A supplier of seasonal products produces to stock and sells these products to a wholesaler. The wholesaler orders from the supplier a single order for delivery at the beginning of the season. This happens just after the wholesaler has observed its demand. The wholesale price is SAR 70 per product. At the end of the season, the supplier offers the remaining unsold products in the open market for SAR 5 per product. The supplier's financial department estimates the unit production cost at SAR 40 and the production setup cost at SAR 150,000. The wholesaler sells the products at SAR 129 per unit. The wholesaler yearly demand is normally distributed with a mean of 60.000 and standard deviation of 10,000. Use two decimals for all calculations. 


1. How many units should the supplier produce? 


2. Find the supplier's expected profile.


3. How many units does the supplier expect to sell in the open market? 


4. Find the expected profit of the wholesaler. 

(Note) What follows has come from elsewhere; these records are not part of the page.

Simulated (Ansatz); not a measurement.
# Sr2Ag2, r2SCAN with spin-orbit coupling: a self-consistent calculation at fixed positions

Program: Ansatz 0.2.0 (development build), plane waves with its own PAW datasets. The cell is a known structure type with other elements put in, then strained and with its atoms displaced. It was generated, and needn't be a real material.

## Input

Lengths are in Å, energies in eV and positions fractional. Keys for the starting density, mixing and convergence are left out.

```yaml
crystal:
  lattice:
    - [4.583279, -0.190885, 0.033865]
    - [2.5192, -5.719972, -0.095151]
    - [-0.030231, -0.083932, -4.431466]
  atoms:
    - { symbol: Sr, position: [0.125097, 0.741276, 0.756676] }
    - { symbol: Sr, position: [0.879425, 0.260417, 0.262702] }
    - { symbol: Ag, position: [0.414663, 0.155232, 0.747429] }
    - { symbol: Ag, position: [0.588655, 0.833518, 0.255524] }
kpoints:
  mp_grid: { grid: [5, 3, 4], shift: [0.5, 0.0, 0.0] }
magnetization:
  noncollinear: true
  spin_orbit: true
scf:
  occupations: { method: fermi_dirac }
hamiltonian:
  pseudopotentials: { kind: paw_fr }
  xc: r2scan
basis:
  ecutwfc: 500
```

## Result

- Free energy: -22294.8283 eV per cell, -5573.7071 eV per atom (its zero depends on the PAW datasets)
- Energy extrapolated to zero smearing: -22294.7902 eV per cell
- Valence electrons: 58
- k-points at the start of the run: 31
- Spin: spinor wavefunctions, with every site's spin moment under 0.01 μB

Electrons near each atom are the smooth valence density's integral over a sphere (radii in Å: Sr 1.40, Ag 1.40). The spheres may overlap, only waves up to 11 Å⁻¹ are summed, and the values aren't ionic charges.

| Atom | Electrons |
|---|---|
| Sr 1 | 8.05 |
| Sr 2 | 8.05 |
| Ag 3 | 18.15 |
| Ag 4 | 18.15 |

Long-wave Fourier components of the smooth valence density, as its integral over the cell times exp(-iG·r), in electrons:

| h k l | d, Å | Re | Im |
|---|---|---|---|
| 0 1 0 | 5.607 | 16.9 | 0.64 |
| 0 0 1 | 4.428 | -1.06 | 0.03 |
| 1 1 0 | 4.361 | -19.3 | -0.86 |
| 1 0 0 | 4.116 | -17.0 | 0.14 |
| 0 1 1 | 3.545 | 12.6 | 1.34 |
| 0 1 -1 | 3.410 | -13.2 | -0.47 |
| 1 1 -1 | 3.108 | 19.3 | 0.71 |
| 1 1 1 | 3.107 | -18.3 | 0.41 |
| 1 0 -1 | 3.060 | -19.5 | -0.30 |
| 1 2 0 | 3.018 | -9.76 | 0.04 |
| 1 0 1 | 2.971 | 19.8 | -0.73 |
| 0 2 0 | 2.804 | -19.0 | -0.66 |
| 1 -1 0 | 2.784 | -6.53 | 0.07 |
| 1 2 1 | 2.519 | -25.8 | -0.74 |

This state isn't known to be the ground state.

To increase the market share, the wholesaler is investigating a proposal to pay the supplier SAR 15 for every unsold product on top of the open market price that the supplier is getting. 


5. Under this plan, how many products should the supplier produce? 


6. Find the expected profit of the supplier. 


7. How many units does the supplier expect to sell in the open market? 


8. Find the expected profit of the wholesaler. 


9. Should the supplier accept this proposal? Justify your answer.